Ann Lesley BarTur Award

Nelly Elagina

DocDocDoc, school of documentary photography


Nelly Elagina was born in 1991 in Voronezh, Russia, and is currently based in Moscow.

Since 2017 she has been a young scientist and studies glaciers. All this time, she has been shooting a photo project and observing the change in glaciers under the influence of climate change.

Nelly is studying at the school of documentary photography (St. Petersburg, Russia). Also she shoots on the topics of religious denominations, and comprehension of death in different communities and particularly Russian funeral culture.


Caucasus, Russia; Moscow, Russia; Svalbard archipelago, Norway

2017 - 2021

Glaciers are one of the main indicators of climate change. A glacier forms in cold temperatures, where seasonal snow doesn’t melt during the year and then turns into ice year after year. Therefore the glacier consists of layers and contains the air of past times. By studying the composition of air and ice, it is clear how the climate has changed in the past — the dependencies of modern glaciation and climate, and by which scenarios our planet can be changed in the future. A relatively small group of scientists — glaciologists — study glaciers.

If talking about the northern hemisphere, the field season lasts approximately from April to September. At this time, glaciologists travel to those regions where the glaciers exist. These regions are usually mountainous or polar. Glaciologists measure the thickness of ice and snow, do deep ice drilling, measure the necessary meteorological parameters, and much more. The work is fraught with dangers, living in harsh conditions, with a certain willingness to freeze.

The action takes place on Greater Caucasus and Svalbard.

Greater Caucasus, Russia — a region with a large glaciation area of ​​approximately 1400 km². The highest peak of Europe, Mount Elbrus has lost 20% of its volume over the past 20 years. The lives of local settlements depend on melt water, and the threat of catastrophic breakthroughs and mudflows has also increased. Currently the glaciers are rapidly shrinking.
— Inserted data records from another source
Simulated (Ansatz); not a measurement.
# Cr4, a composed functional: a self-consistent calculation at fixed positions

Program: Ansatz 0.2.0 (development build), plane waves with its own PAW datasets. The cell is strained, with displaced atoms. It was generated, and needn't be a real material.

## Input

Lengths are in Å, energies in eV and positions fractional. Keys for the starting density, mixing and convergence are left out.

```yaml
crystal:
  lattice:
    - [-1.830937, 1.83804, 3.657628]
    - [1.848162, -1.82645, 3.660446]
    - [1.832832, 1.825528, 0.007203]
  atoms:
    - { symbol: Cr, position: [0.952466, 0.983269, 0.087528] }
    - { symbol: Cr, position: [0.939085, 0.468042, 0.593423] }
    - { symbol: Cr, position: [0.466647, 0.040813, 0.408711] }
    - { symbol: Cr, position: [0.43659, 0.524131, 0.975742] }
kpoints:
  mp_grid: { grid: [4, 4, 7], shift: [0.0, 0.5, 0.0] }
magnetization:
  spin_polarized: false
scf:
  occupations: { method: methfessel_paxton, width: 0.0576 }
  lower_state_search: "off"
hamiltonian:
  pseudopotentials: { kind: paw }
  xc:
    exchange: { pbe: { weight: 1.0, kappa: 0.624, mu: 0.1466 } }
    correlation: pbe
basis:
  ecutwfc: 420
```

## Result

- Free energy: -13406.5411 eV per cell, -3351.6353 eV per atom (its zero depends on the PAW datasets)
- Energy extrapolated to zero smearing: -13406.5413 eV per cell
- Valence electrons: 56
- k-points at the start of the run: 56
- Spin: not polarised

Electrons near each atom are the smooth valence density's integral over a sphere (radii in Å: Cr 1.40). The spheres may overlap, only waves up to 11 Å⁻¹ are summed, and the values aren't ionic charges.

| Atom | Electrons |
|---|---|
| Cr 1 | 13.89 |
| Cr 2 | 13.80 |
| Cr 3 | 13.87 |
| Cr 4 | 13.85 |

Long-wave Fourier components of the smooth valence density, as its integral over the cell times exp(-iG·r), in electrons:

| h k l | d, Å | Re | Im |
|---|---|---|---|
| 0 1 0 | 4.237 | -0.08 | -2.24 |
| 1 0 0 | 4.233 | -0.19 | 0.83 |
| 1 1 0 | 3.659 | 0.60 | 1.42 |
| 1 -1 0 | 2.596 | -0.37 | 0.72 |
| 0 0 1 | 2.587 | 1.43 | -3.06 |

The Svalbard archipelago is located in one of the most rapidly warming regions on Earth. It undergoes an increase in average summer temperature and duration of melt period, along with the impacts of early summer and late autumn rainfalls. Svalbard glaciers are expected to lose ~50% of their mass by 2100. Glaciers cover ~57% of the land area of Svalbard and year by year Svalbard loses ~8 Gt of water.